Forty-three years after the U.S.-supported military coup in Chile, the Central Intelligence Agency continues to withhold information on what it knew about planning for the putsch, and what intelligence it shared with President Richard Nixon, according to redacted documents posted today by the National Security Archive. The documents, among the hundreds of President’s Daily Briefs (PDBs) the CIA declassified last month, excise material that almost certainly has already been released to the public years ago. The section on Chile of the PDB dated September 11, 1973, for example, was completely censored, as was an entire page on Chile provided to Nixon on September 8, 1973, even though thousands of once-sensitive intelligence records from the coup period have already been declassified since at least 1999.

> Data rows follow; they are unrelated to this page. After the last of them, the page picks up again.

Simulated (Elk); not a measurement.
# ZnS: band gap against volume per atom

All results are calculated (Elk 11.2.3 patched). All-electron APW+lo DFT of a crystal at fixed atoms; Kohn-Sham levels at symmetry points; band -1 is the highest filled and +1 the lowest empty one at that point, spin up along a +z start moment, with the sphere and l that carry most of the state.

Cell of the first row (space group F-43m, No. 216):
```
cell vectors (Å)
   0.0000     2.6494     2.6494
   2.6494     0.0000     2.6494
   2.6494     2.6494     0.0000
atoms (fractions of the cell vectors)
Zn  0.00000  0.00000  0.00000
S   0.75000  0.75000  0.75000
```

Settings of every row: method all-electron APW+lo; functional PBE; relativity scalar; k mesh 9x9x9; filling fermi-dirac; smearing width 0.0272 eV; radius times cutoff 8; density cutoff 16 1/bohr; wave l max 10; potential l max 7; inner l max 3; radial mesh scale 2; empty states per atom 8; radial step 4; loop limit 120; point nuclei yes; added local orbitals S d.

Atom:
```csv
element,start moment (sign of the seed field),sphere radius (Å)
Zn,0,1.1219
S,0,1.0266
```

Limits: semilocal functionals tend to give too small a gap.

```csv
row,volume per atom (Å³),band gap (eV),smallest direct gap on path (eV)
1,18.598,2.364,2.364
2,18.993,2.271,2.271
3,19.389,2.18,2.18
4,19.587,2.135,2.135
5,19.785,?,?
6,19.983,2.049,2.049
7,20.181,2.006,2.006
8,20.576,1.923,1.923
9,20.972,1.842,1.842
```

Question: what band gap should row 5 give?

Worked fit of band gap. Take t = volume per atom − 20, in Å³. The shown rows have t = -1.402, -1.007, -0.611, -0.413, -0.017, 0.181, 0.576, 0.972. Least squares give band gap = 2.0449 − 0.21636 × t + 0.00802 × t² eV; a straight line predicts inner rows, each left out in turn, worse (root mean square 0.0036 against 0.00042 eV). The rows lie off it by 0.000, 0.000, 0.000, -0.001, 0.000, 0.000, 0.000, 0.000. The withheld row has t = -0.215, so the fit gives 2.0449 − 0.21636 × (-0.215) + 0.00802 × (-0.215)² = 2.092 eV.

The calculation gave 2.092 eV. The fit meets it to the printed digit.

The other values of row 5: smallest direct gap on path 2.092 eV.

“The CIA is trying – but failing – to hold history hostage,” stated Peter Kornbluh, who directs the Archive’s Chile Documentation Project. By continuing to censor the historical record, he suggested, “the CIA is attempting to cover up what Nixon knew about coup plotting in Chile and when he knew it, as well as hiding the CIA’s own contacts and connections to the coup plotters.”

The National Security Archive today called on the Obama administration, which has prided itself on historical transparency, to revisit the CIA’s determination to withhold the records.  Kornbluh said the Archive would also use mandatory declassification procedures to press for the full release of the censored documents.